Netting new physics from a stellar collapse

Stars more than eight times the mass of our Sun eventually collapse under their own weight, and may explode into spectacular supernovae (Fig. 1). The temperatures and pressures generated in these events are so intense they create a large burst of particles called neutrinos, which eventually reach Earth.

Now, Cecilia Lunardini at Arizona State University and RIKEN BNL Research Center in Upton, USA, has calculated that lots of neutrinos may also reach Earth from ‘failed supernovae’—huge stars that collapse without exploding to produce black holes1.

The neutrino contribution from these failed supernovae could greatly increase the total flux of neutrinos reaching Earth from millions of collapsing stars throughout the universe. Lunardini calls this total the ‘diffuse supernova neutrino flux’.

“In the diffuse flux, the contribution of each supernova is very small, but the total is detectable,” she says. “We only need to reach the right experimental sensitivity to start detecting it.”

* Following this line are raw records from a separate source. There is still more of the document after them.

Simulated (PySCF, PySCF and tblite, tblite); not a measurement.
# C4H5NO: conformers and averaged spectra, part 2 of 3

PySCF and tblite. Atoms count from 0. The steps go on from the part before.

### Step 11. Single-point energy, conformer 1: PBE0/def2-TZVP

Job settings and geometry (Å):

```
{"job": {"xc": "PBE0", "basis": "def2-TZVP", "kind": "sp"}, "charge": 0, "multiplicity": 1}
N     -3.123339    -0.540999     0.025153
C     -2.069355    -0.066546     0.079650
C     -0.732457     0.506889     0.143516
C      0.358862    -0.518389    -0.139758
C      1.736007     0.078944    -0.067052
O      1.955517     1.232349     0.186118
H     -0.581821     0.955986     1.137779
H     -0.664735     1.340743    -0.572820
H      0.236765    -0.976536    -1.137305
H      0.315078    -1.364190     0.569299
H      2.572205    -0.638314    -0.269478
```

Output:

Unfortunately, neutrinos are notoriously difficult to detect because they barely interact with other matter. One of the world’s best detectors is the Super-Kamiokande (‘Super-K’) neutrino observatory, situated in a mine beneath Gifu prefecture Japan, and even it requires 50,000 tons of ultra-pure water to scatter the neutrinos.

Lunardini decided to calculate whether a device like Super-K could detect neutrinos from supernovae collapsing into black holes.

“The idea that neutrinos are emitted in black-hole-forming collapses is not new,” she says. “The novelty of my work is in showing that these neutrinos can build up to a significant diffuse flux, thus adding to the flux from successful supernovae.”

In fact, Lunardini calculated that the Earth may receive up to one neutrino per square centimeter per second from failed supernovae. This is even more than the flux from successful supernovae, but probably beyond the detection limit of Super-K.

There is growing support in the scientific community to build larger, more sensitive neutrino detectors containing up to a million tons of water. Once these bigger detectors are built, Lunardini thinks it is only a matter of time before the diffuse neutrino flux can be measured. The results could reveal some fascinating new physics.

“[Failed supernovae] are very difficult to study with telescopes due to the fact that they do not explode but just disappear from the sky without much emission other than neutrinos,” says Lunardini. “The possibility to get information on these objects—even just to test their presence and how many there are in the universe—with neutrinos is exciting.”